One of the most common questions I receive wearing both the appraiser and broker hats in real estate is: will this house pass the appraisal for FHA lending?
To provide some context the FHA (Federal Housing Administration) loan is offered by FHA approved lenders and are insured by FHA. This minimizes the risk for the lender. In order to offer this insurance FHA has an entire handbook (Handbook 4000.1) of guidelines that must be met with standards for the borrower(s) and the property being purchased. In order to minimize risk FHA's standards are set to ensure that the properties FHA is insuring meet certain safety and condition elements.
The role of the appraiser is to be the eyes, analyze and report defective conditions and provide photo documentation of the interior and exterior condition of the property to the lender.
Key takeaway that is hard to understand. The borrower pays up front for the appraisal in most cases. Yet, the client on the appraisal is the lender and by the Uniform Standards of Professional Appraisal Practice and its confidentiality rule: the only communication the appraiser can have is with the client on the report. If that information seems difficult to grasp, it is for most folks who pay for a service. In this case it does work in the favor of the consumer. It ensures that the appraisal will a non-partisan opinion of value and the results will be confidential. Both of which benefit the consumer.
FHA has minimum property requirements and standards that the property must meet in order to be eligible for an FHA insured loan.
FHA requirements begin with legal use. The property's zoning must be reported and the property must comply with all zoning ordinances.
The appraiser must report on any encroachments that might affect the property. That is, any intrusion on the real estate being used for collateral in any way physically. Easements and deed restrictions must be reported on as well if they would affect use, value or marketability in any way.
The appraiser is asked to comment on any externalities. Any heavy traffic, airport noise, overhead power lines or anything else outside the property boundaries that would affect use, value or marketability of the property.

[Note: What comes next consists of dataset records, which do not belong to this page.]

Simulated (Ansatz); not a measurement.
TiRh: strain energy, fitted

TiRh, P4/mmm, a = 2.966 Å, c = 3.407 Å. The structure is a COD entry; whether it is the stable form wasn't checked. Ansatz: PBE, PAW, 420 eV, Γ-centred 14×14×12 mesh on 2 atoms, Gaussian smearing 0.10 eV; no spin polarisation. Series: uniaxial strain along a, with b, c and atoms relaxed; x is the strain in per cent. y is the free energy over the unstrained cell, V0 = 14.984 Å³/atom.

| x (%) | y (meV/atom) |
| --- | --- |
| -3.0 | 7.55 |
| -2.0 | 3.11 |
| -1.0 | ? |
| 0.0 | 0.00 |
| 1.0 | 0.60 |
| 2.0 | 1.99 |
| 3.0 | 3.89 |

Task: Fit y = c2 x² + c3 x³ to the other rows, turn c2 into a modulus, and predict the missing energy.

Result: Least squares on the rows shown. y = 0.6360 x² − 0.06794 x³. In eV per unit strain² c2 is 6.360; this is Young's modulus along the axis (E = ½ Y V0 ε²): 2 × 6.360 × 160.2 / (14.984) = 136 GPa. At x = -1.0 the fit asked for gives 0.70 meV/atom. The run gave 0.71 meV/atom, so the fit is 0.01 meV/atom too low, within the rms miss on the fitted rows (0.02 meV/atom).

The appraiser will be asked to verify the access to the property is an all-weather road surface over which typical passenger and emergency vehicles could traverse regardless of the weather conditions. The appraiser must also describe the access, either private or public and make note of the condition of the access.
The appraiser must note onsite hazards or nuisances and conditions that could endanger the health and safety of the occupants or affect marketability going forward.
These health and safety standards include looking at the grading to make sure there is no standing water around the foundation or in the crawlspace or basement and that positive drainage away from the structure is being achieved. The appraiser is to look for the existence of sinkholes, slush pits, underground storage tanks or other environmental hazards on the property. The appraiser will research and report on the location of the property and identify if it is in a Special Flood Hazard Area.
Inside the home there are many more requirements to ensure the health and safety of the occupants in the future. The appraiser is to make a thorough inspection of the home including a head and shoulders inspection of the attic and crawlspace or walk through of the basement to see all readily observable conditions. If there are any mechanical systems in the basement the crawlspace is to be at least 18" in height to accommodate maintenance on those systems.
The appraiser will research and report on there being a safe and potable water source with sufficient pressure and available hot water working to be of use for residential dwelling. Every living unit must have one bathroom with at least a toilet, shower and water closet with safe method of sewage disposal. The appraiser must operate the toilets and water faucets to discover function and the presence of leaks.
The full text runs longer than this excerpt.